Oil today looks exactly like Gold before its historic breakout [Video]
|Markets rarely broadcast their most profitable opportunities. They form quietly – dismissed by consensus, under-owned by institutions and overshadowed by louder narratives – before repricing with startling speed.
Oil today bears striking resemblance to Gold eighteen months ago.
Then, precious metals were ignored, side-lined in favour of artificial intelligence and high-growth equities. Positioning was light. Capital allocation was minimal. Yet the structural case was strengthening beneath the surface. When the rotation came, it was decisive.
The global energy complex now sits at a similar inflection point.
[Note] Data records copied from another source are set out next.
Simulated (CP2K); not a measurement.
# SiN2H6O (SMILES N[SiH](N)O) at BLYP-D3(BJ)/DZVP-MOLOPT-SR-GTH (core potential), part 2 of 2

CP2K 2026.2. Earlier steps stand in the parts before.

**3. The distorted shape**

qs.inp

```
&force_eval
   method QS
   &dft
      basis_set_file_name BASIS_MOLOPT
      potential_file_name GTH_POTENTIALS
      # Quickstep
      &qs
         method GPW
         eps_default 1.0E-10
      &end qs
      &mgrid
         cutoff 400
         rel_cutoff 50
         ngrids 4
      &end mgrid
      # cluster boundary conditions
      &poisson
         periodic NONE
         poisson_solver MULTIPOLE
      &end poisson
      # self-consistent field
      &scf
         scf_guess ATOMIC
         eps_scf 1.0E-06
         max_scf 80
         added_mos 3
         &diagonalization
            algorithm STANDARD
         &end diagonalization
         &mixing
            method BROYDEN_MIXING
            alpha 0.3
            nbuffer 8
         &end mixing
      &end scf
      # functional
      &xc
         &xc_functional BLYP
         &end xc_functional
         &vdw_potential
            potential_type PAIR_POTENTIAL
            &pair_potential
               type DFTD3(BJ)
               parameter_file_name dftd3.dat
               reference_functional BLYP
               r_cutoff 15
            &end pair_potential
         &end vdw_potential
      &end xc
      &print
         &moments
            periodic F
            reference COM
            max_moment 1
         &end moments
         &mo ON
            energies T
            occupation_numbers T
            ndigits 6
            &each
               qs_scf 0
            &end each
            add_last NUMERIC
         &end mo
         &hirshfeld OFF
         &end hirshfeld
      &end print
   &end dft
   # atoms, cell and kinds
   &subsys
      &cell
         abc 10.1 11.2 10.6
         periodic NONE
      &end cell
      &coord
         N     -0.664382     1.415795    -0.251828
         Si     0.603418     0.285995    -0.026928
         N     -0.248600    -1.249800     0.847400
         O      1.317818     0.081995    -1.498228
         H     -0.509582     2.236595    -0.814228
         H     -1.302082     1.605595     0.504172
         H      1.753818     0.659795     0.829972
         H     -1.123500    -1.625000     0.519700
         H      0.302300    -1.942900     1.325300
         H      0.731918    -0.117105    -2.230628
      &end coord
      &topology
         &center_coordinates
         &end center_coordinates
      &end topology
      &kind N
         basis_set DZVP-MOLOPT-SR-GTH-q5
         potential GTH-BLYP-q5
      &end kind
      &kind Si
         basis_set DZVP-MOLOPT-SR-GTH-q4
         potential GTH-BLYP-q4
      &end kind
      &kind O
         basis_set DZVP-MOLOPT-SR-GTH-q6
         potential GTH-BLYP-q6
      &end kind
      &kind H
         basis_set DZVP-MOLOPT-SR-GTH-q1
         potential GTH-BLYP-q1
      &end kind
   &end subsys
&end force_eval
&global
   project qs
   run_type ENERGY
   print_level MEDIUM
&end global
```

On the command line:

While capital crowds into mega-cap technology and overstretched equity indices, Crude markets are tightening in plain sight. Positioning remains historically light. Upstream investment is still well below the levels required to materially expand global supply.
And yet structural demand continues to grind higher.
This is the anatomy of a coming energy rotation.
Over the past ten years, the Oil industry has been systematically deprived of capital.
ESG orthodoxy, subsidy-driven renewable expansion and peak-demand narratives have shaped institutional flows. Banks have restricted financing. Policymakers have signalled managed decline rather than expansion.
The data is unambiguous: global upstream investment has not returned to pre-2014 levels. Spare capacity outside OPEC remains thin. U.S shale growth – once the world’s swing supplier – is moderating as capital discipline replaces expansion-at-any-cost.
Demand, however, has not collapsed.
According to Lars Hansen, Head of Research at The Gold & Silver Club, the imbalance is structural rather than cyclical.
“We are witnessing a market priced for abundance when the data increasingly points to constraint. Investment has lagged for nearly a decade. Supply growth cannot simply be willed into existence once capital has been withheld.”
That imbalance does not resolve itself gently.
Artificial intelligence is widely framed as a software revolution.
In reality, it is an Energy story.
Data centres are among the most energy-intensive assets ever constructed. Training large-scale AI models requires vast computational power, advanced cooling infrastructure and resilient grids. Hyperscale facilities are expanding rapidly across North America, Europe and Asia.
More compute. More fabrication. More automation. More cooling.
Energy demand scales with technological progress. It always has.
Despite rapid renewable build-outs, fossil fuels remain critical for baseload stability, petrochemicals, aviation, maritime transport and heavy industry. Oil remains deeply embedded across global logistics and manufacturing supply chains.
Hansen adds: “AI does not reduce energy intensity – it amplifies it. Every digital layer rests on a physical foundation. Markets are underestimating the scale of the energy requirement beneath the AI transition.”
The structural demand floor appears materially stronger than consensus forecasts imply.
Layer geopolitical fragility onto constrained supply and the asymmetry becomes clearer.
A significant portion of global seaborne Crude still transits through the Strait of Hormuz – a chokepoint exposed to persistent regional tensions. Yet markets continue to price relative stability.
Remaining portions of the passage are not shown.